Alerting - 2i2c Infrastructure Guide

We have a few alerts configured to notify us when things go wrong and we use PagerDuty to manage them.

How to manage alerts¶

Severity levels¶

When an alert threshold is crossed, an automatic notification is sent to PagerDuty and the #pagerduty-notifications channel on the 2i2c Slack.

Each alert setup with Jsonnet has a severity level set through the *.jsonnet configuration file. The severity levels are:

take immediate action
same day action needed
action needed this week
to be planned in sprint planning

This level is what determines how quickly you should respond to the alert and translates into the priority of the incident created in PagerDuty. It does this by running an Event Orchestration after an incident is created. This Event Orchestration is what sets a priority based on the severity label.

Priority levels¶

The PagerDuty alerts can have a priority between P1 and P4 or have no priority set at all.

P1 alerts¶

These alerts signal an ongoing community outage! An outage is a period of time when a hub is unavailable or its critical services are not functioning as expected and impacting two or more of hub users’ activity
The priority is set by:
- PagerDuty’s Event Orchestration if the alert has a take immediate action severity or based on the Service it pertains. (E.g. all JupyterHub health checks are P1s)
- Manually by the engineer

P2 alerts¶

These alerts signal that the community is about to be affected if we don’t do something asap. E.g. bumping a hub’s home directory when it has less than 10% available.
The priority is set by PagerDuty’s Event Orchestration if the alert has a same day action needed severity or based on the Service it pertains. (E.g. all JupyterHub health checks are P1s)

P3 alerts¶

Correlate with the action needed this week severity level
Community about to be affected if we don’t do something soon, but not immediately

P4 alerts¶

Correlate to be planned in sprint planning severity level
Community not necessarily affected on a specific timeline, but we must take some action into the committed column of next sprint

Alerts configured with Jsonnet¶

Certain alerts are configured in support deployments using Jsonnet in our Infrastructure.

Configuration¶

We use the Prometheus alert manager to set up alerts that are defined in the helm-charts/support/values.jsonnet file.

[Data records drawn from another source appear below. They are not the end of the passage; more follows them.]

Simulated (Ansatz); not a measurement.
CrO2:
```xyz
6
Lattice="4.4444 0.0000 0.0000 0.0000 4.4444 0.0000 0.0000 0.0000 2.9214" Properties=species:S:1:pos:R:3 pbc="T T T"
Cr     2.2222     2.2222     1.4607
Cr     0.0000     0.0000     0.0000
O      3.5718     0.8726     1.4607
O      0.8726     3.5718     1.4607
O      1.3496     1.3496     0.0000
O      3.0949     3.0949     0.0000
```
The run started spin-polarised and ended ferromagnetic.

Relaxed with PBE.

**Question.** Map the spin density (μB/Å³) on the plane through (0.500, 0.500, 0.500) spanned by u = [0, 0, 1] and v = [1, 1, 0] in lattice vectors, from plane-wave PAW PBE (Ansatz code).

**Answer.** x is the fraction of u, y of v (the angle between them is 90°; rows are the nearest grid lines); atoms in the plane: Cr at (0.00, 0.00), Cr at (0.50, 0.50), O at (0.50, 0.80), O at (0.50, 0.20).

At the time of writing, we have the following alerting rules groups, and under each group there are one or more alerts:

PVC available capacity For when a persistent volume claim (PVC) is approaching full capacity, with the following alerts:
- Home Directory Disk 90% full
- Home Directory Disk 100% full (outage)
- Hub Database Disk 90% full
- Prometheus Disk 90% full
Important Pod Restart For when a pod has restarted, with the following alerts:
- jupyterhub-groups-exporter restart
- jupyterhub-home-nfs restart
- jupyterhub-cost-monitoring restart
- support-grafana restart
- support-prometheus-server restart
- proxy restart
Server Startup Failure For when a user server has failed to start.
DiskIO saturation For when a disk is approaching IO saturation
Pods stuck in an undesirable state for too long For when there’s a pod that’s stuck in Pending for more than 15m or a pod stuck in Terminating for more than 10m.
Possible application outage For when an application is not working as expected.

Each of these alerts is integrated with a Pagerduty Service. And these services can then be grouped under Pagerduty Business Services that can be presented on the status page.

Alerts configured with Terraform¶

Some alerts are configured at the infrastructure using Terraform.

Configuration¶

AWS NFS Home Directory IOPs & Throughput When the EBS volume for NFS home directory storage becomes saturated at the provisioned IOPs or throughput limits for three in five one-minute collection periods, a CloudWatch Alarm is triggered, which propagates through to PagerDuty.

Important Pagerduty pages to know about¶

All of the alerts we have configured are managed by Pagerduty There are some important web pages provided by Pagerduty that are relevant to know about:

2i2c’s Pagerduty page
List of incidents This is where all incidents can be found
Internal status page This is where outages will show up, per business service. Clicking on an incident from this page will link you to the alert.
External status page This is where outages will show up, per business service to the outside world. This is where people can:
- subscribe for updates about outages
- subscribe to get info about maintenance windows that we might post
- Find out about the uptime of each Business Service.